Sweetwater Creek State Park

Sara and I went to a painting class at Sweetwater Creek State Park. It was a very well run park, they have a neat little visitor center. I want to go back and check out all of the trails when it gets a bit warmer.

A small bit of cash and the park provided paint, paper, and scenery. We went to an old civil war era cotton/textile mill. The mill was burned during the war and never rebuilt. They moved the workers to the north and would not allow them to return until after the war. There was nothing to return to, so it might have been for the best. There was a protective fence, but we got to go inside to paint. In the 1970's, some good ol boys would go down there and get drunk and shoot at a wall. None of the bullet damage to the brick was from the civil war.

I made a pencil drawing of this arch that had wood supporting it (which I later found that the wood was only there so that it would not collapse, it was open in civil war times). The water that ran the mill came through the hole in the wall from the arch. Its "backwards" in the sense that I am used to drawing boxes from the outside (perspective is wrong). Although, it would be right if the tree was on the outside, and we pretended that I was sitting outside of the ruins and looking into a mirror.

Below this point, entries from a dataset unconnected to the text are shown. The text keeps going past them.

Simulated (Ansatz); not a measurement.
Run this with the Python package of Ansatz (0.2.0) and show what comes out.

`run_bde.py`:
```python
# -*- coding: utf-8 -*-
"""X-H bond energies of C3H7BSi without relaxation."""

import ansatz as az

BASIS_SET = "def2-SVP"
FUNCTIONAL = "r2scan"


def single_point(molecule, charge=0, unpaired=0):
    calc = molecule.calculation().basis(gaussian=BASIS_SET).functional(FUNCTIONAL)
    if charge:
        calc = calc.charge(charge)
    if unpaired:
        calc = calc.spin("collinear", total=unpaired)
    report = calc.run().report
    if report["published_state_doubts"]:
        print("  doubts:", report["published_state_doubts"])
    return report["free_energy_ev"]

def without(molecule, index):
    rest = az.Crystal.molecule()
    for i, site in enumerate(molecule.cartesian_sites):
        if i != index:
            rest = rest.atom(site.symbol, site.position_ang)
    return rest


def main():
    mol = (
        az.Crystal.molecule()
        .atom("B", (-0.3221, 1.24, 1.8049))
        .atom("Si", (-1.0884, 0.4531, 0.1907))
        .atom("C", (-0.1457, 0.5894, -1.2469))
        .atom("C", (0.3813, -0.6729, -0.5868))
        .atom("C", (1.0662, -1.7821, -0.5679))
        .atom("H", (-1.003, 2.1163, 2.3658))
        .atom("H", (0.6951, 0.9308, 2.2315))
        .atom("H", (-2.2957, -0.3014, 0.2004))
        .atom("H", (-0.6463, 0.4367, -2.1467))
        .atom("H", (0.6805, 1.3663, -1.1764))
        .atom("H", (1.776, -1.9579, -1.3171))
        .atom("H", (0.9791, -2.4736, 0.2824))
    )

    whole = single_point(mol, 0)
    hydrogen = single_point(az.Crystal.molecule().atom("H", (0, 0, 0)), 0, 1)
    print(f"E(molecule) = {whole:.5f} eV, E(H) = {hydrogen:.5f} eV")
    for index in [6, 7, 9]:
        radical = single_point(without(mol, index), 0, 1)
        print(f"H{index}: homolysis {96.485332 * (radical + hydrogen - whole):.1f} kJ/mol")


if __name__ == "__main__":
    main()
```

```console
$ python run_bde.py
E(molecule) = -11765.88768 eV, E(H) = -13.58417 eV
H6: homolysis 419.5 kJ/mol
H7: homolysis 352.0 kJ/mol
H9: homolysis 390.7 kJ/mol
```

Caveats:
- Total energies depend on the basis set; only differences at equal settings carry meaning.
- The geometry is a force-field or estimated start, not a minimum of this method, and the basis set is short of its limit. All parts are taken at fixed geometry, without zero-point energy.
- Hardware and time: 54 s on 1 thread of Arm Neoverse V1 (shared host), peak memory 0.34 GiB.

In the painting, the perspective is correct. Without the black lines, the painting would suck. I should have used darker shades to delimit the objects instead of black, but I suck at mixing paint.

I took some pictures of the scenery, it was a pretty neat place to visit.

And a picture of the ruins, from the outside. The wooden arch is on the left.

We had lunch at the end of a trail, overlooking the "falls" (rapids).
The rest of the day was also awesome, we went to the melting pot for dinner. We were so stuffed that we prompted fell asleep when we got home.

2 comments:

mike faria said...

nice drawing!

SPAM said...

I'm a big fan of Sweetwater Creek State Park. The one bummer thing is that some of the stairs and trails near the river and the bridge that crosses the river to get to the rest of one particularly hilly trail on the other side were washed away from the Flood of Ought Nine. At some point I'd like to do the orienteering course they have up.